Chidambaram slams govt for its ‘heavy-handed’ approach towards NPA
New Delhi, Sep 21 : Senior Congress leader P Chidambaram Friday slammed the Modi government for its banking policy, saying due to its “heavy-handed” approach towards non-performing assets, banks have no money to lend.
In a series of tweets, the former finance minister also claimed that though export credit had declined from Rs 39,000 crore in June, 2017, to Rs 22,300 crore in June, 2018, the government thinks that it is taking steps to boost exports.
“In a climate of suspicion and vendetta, the only thing a banker looks forward to is the date of retirement.

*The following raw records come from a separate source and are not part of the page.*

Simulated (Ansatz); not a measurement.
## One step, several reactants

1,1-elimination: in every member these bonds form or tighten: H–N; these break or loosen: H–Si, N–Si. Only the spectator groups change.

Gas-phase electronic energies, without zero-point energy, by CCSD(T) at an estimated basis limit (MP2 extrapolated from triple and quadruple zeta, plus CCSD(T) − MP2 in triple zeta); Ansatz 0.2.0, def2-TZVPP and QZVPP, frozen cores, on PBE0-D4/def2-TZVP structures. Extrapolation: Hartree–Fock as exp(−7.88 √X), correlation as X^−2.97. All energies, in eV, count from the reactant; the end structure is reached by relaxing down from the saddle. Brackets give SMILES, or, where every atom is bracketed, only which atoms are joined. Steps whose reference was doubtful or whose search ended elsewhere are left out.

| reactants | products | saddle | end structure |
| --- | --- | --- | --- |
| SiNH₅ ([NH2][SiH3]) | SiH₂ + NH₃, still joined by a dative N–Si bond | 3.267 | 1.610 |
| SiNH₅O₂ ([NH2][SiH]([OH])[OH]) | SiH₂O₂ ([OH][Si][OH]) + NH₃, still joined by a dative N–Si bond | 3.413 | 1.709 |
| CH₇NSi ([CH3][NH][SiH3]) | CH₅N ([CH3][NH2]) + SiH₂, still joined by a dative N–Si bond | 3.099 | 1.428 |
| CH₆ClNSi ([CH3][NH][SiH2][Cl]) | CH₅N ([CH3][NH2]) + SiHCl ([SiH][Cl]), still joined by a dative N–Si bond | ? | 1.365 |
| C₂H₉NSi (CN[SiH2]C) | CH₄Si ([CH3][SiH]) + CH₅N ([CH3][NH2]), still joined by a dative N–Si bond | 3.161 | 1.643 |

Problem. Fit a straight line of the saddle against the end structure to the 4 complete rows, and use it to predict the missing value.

“Thanks to the NDA government’s heavy-handed approach to the NPA problem, banks have no money to lend and bankers have no mind to lend,” he said.
Chidambaram said the report of the United Nations Development Programme (UNDP) and the Oxford Poverty and Human Development Initiative has said 27.1 crore people in India were lifted out of poverty between 2005-06 and 2015-16 and of those 10 years, the UPA was in the government for eight years.
“For the BJP government, its bloggers and bhakths, every problem is a ‘legacy’ issue. Wish to remind them that lifting 27.1 crore people out of poverty is also a ‘legacy’ issue,” he said.
Painting a gloomy picture of the banking sector, the Reserve Bank of India (RBI) has said Gross NPA ratio of banks is likely to rise from 11.6 per cent in March 2018 to 12.2 per cent by the end of the current fiscal.
In its Financial Stability Report (FSR), the RBI has said stress in the banking sector continues as gross non-performing advances (GNPA) ratio rises further.
“Macro-stress tests indicate that under the baseline scenario of current macroeconomic outlook, SCBs’ (scheduled commercial banks) GNPA ratio may rise from 11.6 per cent in March 2018 to 12.2 per cent by March 2019,” it said.
Referring to the 11 state-owned banks under prompt corrective action framework (PCA), the RBI said they may experience worsening of their GNPA ratio from 21 per cent in March 2018 to 22.3 per cent by this fiscal-end.